How to store data in memory?

Currently i am developing phoenix application,lets say i have 3 queries to store in database. On success of each query i have to push the id of inserted query with some additional info in memory, later i need to pop the id to do some tasks by cron job, how can i achieve this behaviour??

I do not really understand what you want to achieve. And it will not be clear for others either. Can you elaborate?

You might have a look at agent, which could store id for succesful stored query (Or better, GenServer)

https://hexdocs.pm/elixir/Agent.html

The OTP world has all the tools You need to do it.

You don’t really need cron with elixir.

1 Like

from the following chart, i have transaction document like

{  doc1: { key: value }, doc2: {key: value}, doc3: {key:value}  }

whenever i insert doc1, doc2, doc3, on each successful insert(execute) i want to store the id of executed document in stack(memory)
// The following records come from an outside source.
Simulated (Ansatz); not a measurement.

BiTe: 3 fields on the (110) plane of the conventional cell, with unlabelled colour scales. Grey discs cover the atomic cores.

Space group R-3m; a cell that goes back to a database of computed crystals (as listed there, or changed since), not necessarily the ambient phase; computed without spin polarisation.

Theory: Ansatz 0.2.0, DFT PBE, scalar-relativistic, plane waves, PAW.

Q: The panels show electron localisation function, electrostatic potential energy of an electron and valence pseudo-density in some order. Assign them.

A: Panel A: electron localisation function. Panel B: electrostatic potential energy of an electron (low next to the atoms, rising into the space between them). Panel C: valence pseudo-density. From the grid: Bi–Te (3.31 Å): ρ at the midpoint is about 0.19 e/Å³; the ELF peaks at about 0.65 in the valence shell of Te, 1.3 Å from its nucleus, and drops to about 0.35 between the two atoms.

the reason why i am storing is, For example if doc1 and doc2 is executed successfully and doc3 fails then i have to popup the id from stack for doc1 and doc2 and delete from database

You can wrap this in a transaction, if one fails, all are failing

there is lack of transaction in mongodb so that i prefer this method to achieve

Look at Ecto multi

https://hexdocs.pm/ecto/Ecto.Multi.html

from the following link ecto3 not support mongo_db so i directly use mongodb_driver , Is it possible to use Ecto Multi?

Whatever reason You have to get stuck with mongodb, I find it overkill to use elixir for checking db transaction. I see what You want to do, but You should think if there is a better solution, in the first place.

thanks, i will find better solution mean time if i use this technique what kind of storage should i use Agent or ETS ??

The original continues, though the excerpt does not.